Pay for the Cash, Get the $2 Billion Mine for Free
A classic deep-value asset-play case study.
This is the story of my first ever foray into mining stocks.
Before this point, I had been scared off. Almost everyone I spoke to told me that nothing good ever came from such stocks and I should do myself a favour and stay away.
The advice was always fearful but vague. Like when you mention doing a Ouija board to your dad.
Then, one day in January 2024, I found something irresistible.
It was a stock trading very close to its net-cash position, with a significant amount of other assets on the balance sheet and a very strong record of FCF earnings in recent years.

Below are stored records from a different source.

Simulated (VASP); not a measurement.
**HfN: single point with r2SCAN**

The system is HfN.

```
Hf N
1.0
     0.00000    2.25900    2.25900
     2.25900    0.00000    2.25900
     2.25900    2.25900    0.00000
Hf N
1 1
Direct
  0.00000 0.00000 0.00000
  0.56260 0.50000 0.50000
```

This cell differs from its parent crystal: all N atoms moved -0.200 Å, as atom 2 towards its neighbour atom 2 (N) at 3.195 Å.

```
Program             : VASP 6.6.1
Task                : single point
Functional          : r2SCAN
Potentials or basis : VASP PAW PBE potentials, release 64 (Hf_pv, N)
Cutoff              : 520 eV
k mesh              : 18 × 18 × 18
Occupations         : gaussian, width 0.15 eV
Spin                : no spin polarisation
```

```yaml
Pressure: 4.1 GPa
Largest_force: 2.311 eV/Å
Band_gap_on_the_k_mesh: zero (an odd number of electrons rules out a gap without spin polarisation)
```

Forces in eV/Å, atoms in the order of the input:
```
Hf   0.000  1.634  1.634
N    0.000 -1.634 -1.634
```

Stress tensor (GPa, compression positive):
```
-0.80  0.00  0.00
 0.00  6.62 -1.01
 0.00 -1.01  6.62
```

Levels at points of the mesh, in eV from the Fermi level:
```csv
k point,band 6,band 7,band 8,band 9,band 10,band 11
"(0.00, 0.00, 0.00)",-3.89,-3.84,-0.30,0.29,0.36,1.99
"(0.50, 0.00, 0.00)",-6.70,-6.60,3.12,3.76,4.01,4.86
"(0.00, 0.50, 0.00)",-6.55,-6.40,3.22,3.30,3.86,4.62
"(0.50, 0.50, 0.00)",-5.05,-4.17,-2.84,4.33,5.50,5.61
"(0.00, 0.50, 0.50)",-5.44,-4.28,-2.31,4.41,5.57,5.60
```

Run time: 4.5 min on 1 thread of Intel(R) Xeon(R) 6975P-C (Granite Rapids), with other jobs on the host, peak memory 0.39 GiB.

The business was called Base Resources (BSE) and it was an Australian based mining company.
They specialised in mineral sands, specifically, ilmenite, rutile and zircon.
These are used in a wide array of products and industries, from paint and ceramics to electronic components.
The mines were in Africa and it had a decent history of cash generation and profitability.
It had two mines that were particularly notable. The first one was in Kenya (Kwale Operation) and the second one was in Madagascar (Toliara Project).
The financial metrics (when I found it) were as follows:
NCAV Ratio: 3
TBV Ratio: 0.8
EV/FCF Ratio: 2.4
P/FCF Ratio: 3.6
5Y Shareholder Yield: 20%
These metrics were generated almost entirely by its Kenya operation because the other mine hadn’t started yet.
The government of Madagascar was wrangling over royalty terms which delayed production.
The problem with all of this was that the Kenyan mine was now exhausted and being wound down. The projected completion date for this was the end of 2024.
The market had started pricing this as an existential crisis.
You could purchase the entire company for less than the value of its tangible assets.
The market kind of had a point. No mines = no cash-flow.
Digging Deeper
This concerned me, so I started digging a bit more into the exact situation I’d be in if I bought the entire business as a private owner.
It turns out that a few weeks before I found it, the management team had upgraded their assessment of the Toliara project.
They estimated that the new mine had a net-present-value of $2 billion (with a B) USD.
So, if I did buy the entire company, I’d be paying for the cash and getting everything else, including this $2bn asset for free.
I could, theoretically, suck out the cash, cut all the costs and sell the assets. It was a risk-free bet.
My concern switched to excitement. Like when you find £20 in an old coat pocket.
The margin of safety seemed enormous and the main risk seemed to be the opportunity cost of holding the shares while management figured out how to proceed.
So, I bought at an average price of $0.16 per share. The stock then fell about 35% and stayed there for several weeks.
The Pay-out
In April 2024, I woke to an announcement that the management team had negotiated a sale of the business to a competitor.
The offer was $0.30 per share composed of $0.04 in cash and $0.26 in stock of the acquiring company.
The stock immediately jumped to $0.24 and later rallied to $0.29.
After researching the other stock I decided I didn’t much want to own those shares and took my position off at $0.24.
This gave me a profit of 40% in three months. I was perfectly happy with that.
Although, I did regret not putting more than 5% of my portfolio into the stock and also buying more when it dropped lower.
The Takeaway
This was a classic hidden asset play. The market focused on the vanishing cash flow and ignored the multi-billion-dollar mine.
And ironically, the “crisis” forced management to act, unlocking value much faster than anyone expected.
These kinds of setups exist right now.
You just have to know where to look.